* To receive 200 bln yen debt-for-equity swap from banks
* To also get 25 billion yen from turnaround fund
* Posted annual net loss of 222 bln yen
* Will cut 10 pct of global workforce, sell headquarters (Adds details and comments from investor, banker)
By Ritsuko Ando
TOKYO, May 14 (Reuters) - Japan’s Sharp Corp said it had secured a $1.9 billion bailout, its second major bank-led rescue in three years, after falling deep into the red as its smartphone display business was battered by competition from Asian rivals.
But while new restructuring measures will include 5,000 job cuts or 10 percent of its global workforce as well as the sale of its headquarters, the steps were seen as not going far enough.
Chief Executive Kozo Takahashi said he was not considering spinning off the company’s troubled display business and would continue making TVs in Japan, leaving investors doubting the company’s long-term viability.

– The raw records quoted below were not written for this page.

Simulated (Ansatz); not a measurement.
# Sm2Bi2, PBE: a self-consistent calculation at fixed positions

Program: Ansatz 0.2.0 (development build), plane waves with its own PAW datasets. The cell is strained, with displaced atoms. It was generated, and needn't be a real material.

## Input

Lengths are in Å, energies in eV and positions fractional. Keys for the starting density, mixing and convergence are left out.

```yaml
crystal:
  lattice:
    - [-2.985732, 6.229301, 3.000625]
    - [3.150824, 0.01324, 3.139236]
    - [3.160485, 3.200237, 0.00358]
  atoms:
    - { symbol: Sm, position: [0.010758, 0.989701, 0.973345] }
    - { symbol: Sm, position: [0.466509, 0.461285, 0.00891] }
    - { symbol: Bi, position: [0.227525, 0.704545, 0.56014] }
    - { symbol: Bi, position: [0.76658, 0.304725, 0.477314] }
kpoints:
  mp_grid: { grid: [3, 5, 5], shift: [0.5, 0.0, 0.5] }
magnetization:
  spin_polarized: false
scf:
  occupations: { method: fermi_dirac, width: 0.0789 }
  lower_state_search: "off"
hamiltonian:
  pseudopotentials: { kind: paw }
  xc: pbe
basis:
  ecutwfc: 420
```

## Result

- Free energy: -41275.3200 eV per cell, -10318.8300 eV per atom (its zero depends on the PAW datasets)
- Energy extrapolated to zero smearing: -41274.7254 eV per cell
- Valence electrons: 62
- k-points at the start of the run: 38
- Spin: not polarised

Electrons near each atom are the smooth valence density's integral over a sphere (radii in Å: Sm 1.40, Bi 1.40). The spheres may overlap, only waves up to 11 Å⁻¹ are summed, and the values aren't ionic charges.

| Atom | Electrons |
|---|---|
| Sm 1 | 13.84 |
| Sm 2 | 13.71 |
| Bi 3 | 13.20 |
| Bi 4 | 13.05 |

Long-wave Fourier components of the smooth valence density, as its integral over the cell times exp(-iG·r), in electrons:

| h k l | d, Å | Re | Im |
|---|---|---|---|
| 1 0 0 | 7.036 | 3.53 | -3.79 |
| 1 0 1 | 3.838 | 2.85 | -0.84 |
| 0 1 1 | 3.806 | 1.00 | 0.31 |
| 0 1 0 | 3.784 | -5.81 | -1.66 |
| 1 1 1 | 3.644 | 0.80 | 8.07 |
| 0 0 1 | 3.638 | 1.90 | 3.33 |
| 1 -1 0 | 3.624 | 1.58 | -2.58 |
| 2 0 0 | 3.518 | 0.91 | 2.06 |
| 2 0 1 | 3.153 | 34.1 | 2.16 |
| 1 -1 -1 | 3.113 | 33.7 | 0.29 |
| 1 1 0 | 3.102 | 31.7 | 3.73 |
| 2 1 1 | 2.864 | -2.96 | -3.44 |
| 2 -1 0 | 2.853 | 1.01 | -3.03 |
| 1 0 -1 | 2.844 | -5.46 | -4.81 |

“The current business model is not convincing,” said Mitsushige Akino, chief fund manager at Ichiyoshi Asset Management. “It has cutting-edge display technology but it’s not profitable.”
Under the deal, main lenders Mizuho Bank and Bank of Tokyo-Mitsubishi UFJ will inject a combined 200 billion yen ($1.7 billion) in a debt-for-equity swap.
Japan Industrial Solutions, a corporate turnaround fund owned by a consortium that includes the two banks, will also provide 25 billion yen in return for preferred shares.
But while its lenders signed off on the bailout, they did not view Sharp’s restructuring measures as complete. A senior official at one of Sharp’s main banks said the announcement lacked a solid turnaround plan for the display business.
“Consideration of more measures including possible mergers are necessary. That’s going to take time,” the banker said, declining to be identified due to the sensitivity of the matter.
Sharp, once Apple Inc’s most favoured supplier, posted an annual net loss of 222 billion yen, its third loss in four years, with Takahashi blaming a rapid deterioration in its operating environment in the second half.
He acknowledged management was also to blame for the loss but said he had no plans to step down, at least for the duration of the three-year restructuring plan unveiled on Thursday.
“Of course, if we hadn’t make mistakes we wouldn’t be in this situation,” he told a news conference. “I was central to making this medium-term plan, so I can’t possibly quit in the middle of it.”
He said the company would aim for a return to operating profit, setting a goal of 80 billion yen for the current year and 120 billion yen two years later.
Osaka-based Sharp, which gains much of its revenue from LCD screens and TVs, has tried to focus on high-end displays to protect its margins and avoid directly competing with smaller Asian rivals.
But it has struggled to innovate sufficiently to keep commanding significant premiums from the likes of Apple. In addition to Chinese competitors, it has also faced unexpectedly strong competition from domestic rival Japan Display Inc and has been hit by a weaker yen.
In return for the funding, which will be used to repay debt and finance investments, Sharp will also sell its headquarters and said it might seek a partner for its TV business in North America.
That would follow the licensing of its TV brand in Europe to Universal Media Corp, effectively focusing the company’s resources on Japan and the rest of Asia.
Sharp also said it would reduce its capital to 500 million yen from over 120 billion yen to wipe out cumulative losses on its books - a move that paves the way for resumption of dividends and was seen as key to getting the banks to agree to a deal.
The shares closed on Thursday at 200 yen, down 1 percent on the day and down 25 percent for the year to date. Its market capitalisation has shrunk to 355 billion yen from a peak of 3 trillion yen in late 1999.